6.6 Continuous vs. Continuous: Scatterplot with optional regression line

Visualizing the relationship between two continuous variables is typically done with a scatterplot.

6.6.1 Base R

The scatterplot is one of the simplest plots to create in base R. Simply call plot() with two continuous variables. Adding a regression line is simple, as well. The lm() function fits a linear model, or linear regression in the case of two continuous variables, and abline(), when fed an lm object, plots the regression line.

# With plot, the order is x, y
plot(mydat$stheight, mydat$stweight,
     xlab = "Height (m)", ylab = "Weight (kg)",
     main = "Regression Line")

# Fit regression
reg.fit <- lm(stweight ~ stheight, data = mydat)

# Add regression line
abline(reg.fit)

To add a smoother that is not constrained to be linear instead of a line use lines() and smooth.spline().

# Add a smoother instead of a line
plot(mydat$stheight, mydat$stweight,
     xlab = "Height (m)", ylab = "Weight (kg)",
     main = "Smoother")

# Must remove missing data to use smooth.spline()
SUB <- !is.na(mydat$stheight) & !is.na(mydat$stweight)
lines(smooth.spline(mydat$stheight[SUB], mydat$stweight[SUB]),
      col = "red", lwd = 2)

# Add both a line and a smoother
plot(mydat$stheight, mydat$stweight,
     xlab = "Height (m)", ylab = "Weight (kg)",
     main = "Smoother and Regression Line")

# Fit regression
reg.fit <- lm(stweight ~ stheight, data = mydat)

# Add regression line
abline(reg.fit, col = "blue", lwd = 2)

# Add smoother
SUB <- !is.na(mydat$stheight) & !is.na(mydat$stweight)
lines(smooth.spline(mydat$stheight[SUB], mydat$stweight[SUB]),
      col = "red", lwd = 2)

par(mfrow=c(1,1))

6.6.2 ggplot

In ggplot(), use geom_points() to plot points and geom_smooth() to plot the regression line. It is very easy to add a confidence band for the regression line, as well, by adding se = TRUE.

mydat %>% 
  ggplot(aes(x = stheight, y = stweight)) +
  geom_point() +
  # method = "lm" assumes the formula is y ~ x
  geom_smooth(method = "lm", se = TRUE) +
  labs(x = "Height (m)", y = "Weight (kg)")

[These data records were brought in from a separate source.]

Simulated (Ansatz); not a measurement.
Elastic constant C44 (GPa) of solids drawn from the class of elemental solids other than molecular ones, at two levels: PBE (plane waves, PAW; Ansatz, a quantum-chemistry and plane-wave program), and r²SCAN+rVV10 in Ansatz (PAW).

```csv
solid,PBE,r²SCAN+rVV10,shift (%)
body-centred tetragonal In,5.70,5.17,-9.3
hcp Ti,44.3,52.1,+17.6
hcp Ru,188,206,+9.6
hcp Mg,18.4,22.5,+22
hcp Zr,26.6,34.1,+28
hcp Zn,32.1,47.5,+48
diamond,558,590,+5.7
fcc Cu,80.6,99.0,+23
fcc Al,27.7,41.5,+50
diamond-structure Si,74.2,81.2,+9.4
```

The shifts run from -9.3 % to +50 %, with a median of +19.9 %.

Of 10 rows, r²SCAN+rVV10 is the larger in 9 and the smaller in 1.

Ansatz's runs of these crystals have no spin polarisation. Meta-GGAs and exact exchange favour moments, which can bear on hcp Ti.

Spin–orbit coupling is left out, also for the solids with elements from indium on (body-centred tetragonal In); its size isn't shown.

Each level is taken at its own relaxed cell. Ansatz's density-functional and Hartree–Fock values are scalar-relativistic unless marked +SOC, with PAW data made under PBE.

Alternatively, you can add a smoother by changing the arguments inside geom_smooth().

# Add a smoother instead of a line
mydat %>% 
  ggplot(aes(x = stheight, y = stweight)) +
  geom_point() +
  # stat = "smooth" assumes the formula is y ~ smooth function of x
  geom_smooth(stat = "smooth", se = TRUE) +
  labs(x = "Height (m)", y = "Weight (kg)") 

Or you can add both the linear regression line and a smoother (only the new part of the code shown).

  geom_smooth(method = "lm", se = TRUE) +
  geom_smooth(stat = "smooth", se = FALSE, col = "red") +